While it can be argued that this is a waste of time and we should focus on one strategy, this is a great experiment to find out which one prevails - with the added advantage that the reduction of tech dept and the corresponding improvements in performance, security and comfort will reach the customer earlier, even if the whole path takes longer, which allows us to refine our stories on the way.

 

The boy scout approach is really useful in every day life. Basically everytime we touch an older file we also make sure to create a PR that makes sure it's PEP8. We basically have been doing the same thing. It takes longer overall but it continuously improves the application with less risk of a massive all-in-one rewrite.

 

When inheriting a code base, the boy scout approach is also a good way to ensure you'll work your way into the code and really make it yours.

 

Since tech debt is very difficult to avoid, our team found that it is important to document every cut corner and every tetris block that does not quite fit. We do that in our issue tracking software. So technical debt is documented in issues/tasks/workitems that are labeled "tech debt" so it becomes visible for us and the business end of the application.

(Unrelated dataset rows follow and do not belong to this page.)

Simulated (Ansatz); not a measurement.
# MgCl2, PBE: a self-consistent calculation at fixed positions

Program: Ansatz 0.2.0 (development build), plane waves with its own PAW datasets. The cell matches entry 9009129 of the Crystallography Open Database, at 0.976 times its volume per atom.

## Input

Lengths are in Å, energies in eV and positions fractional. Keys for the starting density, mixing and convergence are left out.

Tetris ref: twitter.com/richrogersiot/status/7...

 

This is a great approach! We try to do the same but it's hard to stick with it.

 

There's two kinds of technical debt. Internal and external.

Internal technical debt is created by the team. For all the excuses we're all familiar with: deadlines, expediency, pressure, rushed, mistakes. The book Clean Code by Robert Martin discusses in depth on how to avoid and correct that kind of technical debt. And paints a clear picture of exactly who to blame: us, the developers.

One of my former bosses had a quote that I love, “If you don’t have the time to do it right, when will you find the time to do it over?” The quote is associated with various people (even though the quote existed before they were born), I'm not sure who deserves attribution.

External technical debt is inflicted upon the application by forces outside of the team's control. Browsers change. C++98 evolves into C++17. Windows 7 evolves into Windows 10. Mac OS 9 becomes Mac OS X. Objective-C gives way to Swift. Best practices in UI of 1995 is clunky by best practices in UI of 2017.

All the points that Adam made apply to both kinds of technical debt. Clean Code can help reduce internal technical debt, and help prevent future debt.

Some may be tempted to say "Hey, I have a great idea! Let's start over! Then we won't have all this terrible technical debt baggage!" I'm vastly more in favor of the "work with what you have; renew, renovate, and refactor from within incrementally" approach. The kind that Adam outlined.

The "big do over" is appealing and tempting, but it is super-risky and expensive. It can work out successfully (I have seen it happen), but it is more likely to go sour (I have seen that happen, too).